An employee is unfairly dismissed if they were dismissed because they made a protected disclosure. In order to be a qualifying disclosure, section 43B Employment Rights Act 1996 says the disclosure must be made in the public interest ‘in the reasonable belief of the worker making the disclosure’. Is a tribunal wrong to consider whether the disclosure really is in the public interest?
In Okwu v Rise Community Action, the employer was a small charity which provided support to people affected by domestic violence, female genital mutilation or HIV. They employed the employee as a specialist worker. In the first few months, the employer raised numerous performance issues with the employee and extended her probationary period. The employee then wrote to the employer saying that they were in breach of the Data Protection Act for not providing an individual mobile phone and secure storage when she was dealing with such sensitive matters. She was dismissed and the letter of dismissal referred to performance issues and her ‘antagonism’ towards the charity. The employee brought an unfair dismissal claim saying she had been dismissed for making protected disclosures. She said nothing else had happened between her probationary period being extended and her dismissal other than her sending the letter.

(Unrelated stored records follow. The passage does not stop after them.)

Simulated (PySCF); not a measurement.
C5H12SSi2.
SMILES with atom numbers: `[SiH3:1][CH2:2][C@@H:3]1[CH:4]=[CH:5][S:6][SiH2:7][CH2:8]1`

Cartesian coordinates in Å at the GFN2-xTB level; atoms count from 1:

The employment tribunal disagreed. They said the disclosures had been in her contractual interests, not the public interest. She had been dismissed because of issues the employer had with her performance and the dismissal was fair. The employee appealed. The Employment Appeal Tribunal allowed her appeal. They said the correct question was whether the employee reasonably believed that her disclosure was in the public interest, not whether the disclosure really was in the public interest. The employee’s work was very sensitive. The EAT said it was hard to see how her disclosure could not, in her reasonable belief, have been in the public interest. The tribunal had either applied the wrong test or not explained its reasons properly. That being the case, if one of the reasons for her dismissal was the content of her letter, it was possible that the employer’s decision was motivated by a protected disclosure. The case was sent back for the same tribunal to reconsider these issues afresh.
This decision shows the importance of restraint when it comes to performance and dismissal issues. In this case, the employer appears to have responded to the employee’s letter in a knee jerk manner without considering the wider ramifications. Employers should scrutinise managers’ potential dismissal decisions and ensure that any employee complaints are carefully considered before action is taken.